Heather Cox Richardson In her History and Politics Chat of August 4, she returns to the question of the U.S. Postal Service, which she has dealt with earlier, and which has recently become a real issue facing the next election (in fact, she foreshadowed this quite some time ago). She then goes on to talk about why America doesn’t have a national childcare scheme (short answer- it’s ‘communism’ and Nixon rejected it). She encourages people to look at Jonathan Swan’s Axios interview with Trump and exhorts people to keep talking about the Russian Bounty scandal, because it’s important.
In the History of the Republican Party Part 9 video of 30 July, she talks about the liberal consensus that was formed when Eisenhower (Republican) took over from Harry Truman, who himself had taken over from FDR and his New Deal. He challenged for the Republican nomination when the Republic party was in danger of being taken back to the big-business oligarchy direction under Robert Taft. Heather is obviously a bit of an Eisenhower fan (although she notes that she has been reminded that Eisenhower’s policies were not good for minorities).
Rough Translations I still really can’t believe, when I’m walking around my local shopping centre or in the park (which are the only two places I can walk) that we are all swathed in masks. In From Niquab to N95 two contradictory French laws are explored: the law that says you cannot cover your face, and the law that says you have to wear a mask. Interestingly, they couldn’t find a French woman who wore a niquab to interview, so they had to resort to Australian niquab-wearers instead.

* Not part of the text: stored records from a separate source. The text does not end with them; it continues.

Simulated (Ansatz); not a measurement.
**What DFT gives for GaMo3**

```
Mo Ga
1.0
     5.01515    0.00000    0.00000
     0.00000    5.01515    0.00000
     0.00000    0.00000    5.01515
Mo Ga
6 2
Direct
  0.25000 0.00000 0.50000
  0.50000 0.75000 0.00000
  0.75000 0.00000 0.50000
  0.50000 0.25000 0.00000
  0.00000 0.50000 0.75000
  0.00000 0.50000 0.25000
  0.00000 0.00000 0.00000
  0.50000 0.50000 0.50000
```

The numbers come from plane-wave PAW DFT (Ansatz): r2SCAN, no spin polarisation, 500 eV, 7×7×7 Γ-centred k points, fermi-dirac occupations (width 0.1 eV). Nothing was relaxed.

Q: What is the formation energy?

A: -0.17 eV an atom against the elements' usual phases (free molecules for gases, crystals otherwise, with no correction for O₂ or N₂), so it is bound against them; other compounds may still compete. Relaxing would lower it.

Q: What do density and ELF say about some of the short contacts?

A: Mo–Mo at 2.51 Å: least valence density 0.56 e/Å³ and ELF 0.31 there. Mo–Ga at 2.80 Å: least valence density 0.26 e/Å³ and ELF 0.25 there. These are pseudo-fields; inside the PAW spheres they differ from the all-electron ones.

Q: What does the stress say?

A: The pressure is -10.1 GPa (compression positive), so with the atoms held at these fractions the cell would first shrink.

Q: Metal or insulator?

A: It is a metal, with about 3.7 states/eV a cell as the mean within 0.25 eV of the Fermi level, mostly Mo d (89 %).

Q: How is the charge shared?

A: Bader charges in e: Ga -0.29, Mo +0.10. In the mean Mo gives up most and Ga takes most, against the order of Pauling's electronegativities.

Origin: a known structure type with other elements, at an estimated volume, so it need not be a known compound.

Dan Snow’s History Hit. It’s strange to hear your own country’s history being told from the perspective of another country. VJ Day: 75 years commemorates the end of hostilities against Japan. His first guest is a British historian (I wish that his show notes said who his guests were) who told this part of the war from very much a British/Empire perspective, where Australia is just one of a number of Far East and African countries fighting for Britain. He makes much of the Indian Ocean war – something Australia rarely focuses on- and Burma looms large. The second guest spoke about the Chinese war against Japan- something, again, which is not high in Australian historiography of WWII and the way that the Nationalists and Communists united to fight Japan- something that the rest of the world did not expect to happen.
Nothing on TV Robyn Annear has crept out of lockdown to talk about Mr Denning’s Umbrage. Mr Denning was a dance master, who ran Quadrille Assemblies in Melbourne in the mid-1850s, constantly battling to keep them ‘respectable’ and hounding his patrons through long advertisements in the Argus. I love this podcast. Narrated in her beautiful, slow Australian accent, there’s a chuckle in her voice and the pop of a champagne cork.
Rear Vision (ABC) How WWII changed Australia has three top-notch historians: Stuart Macintyre, Gwenda Tavan and David Lowe talking about the effect of WWII on Australian history in terms of the economy, immigration and foreign policy. Very good.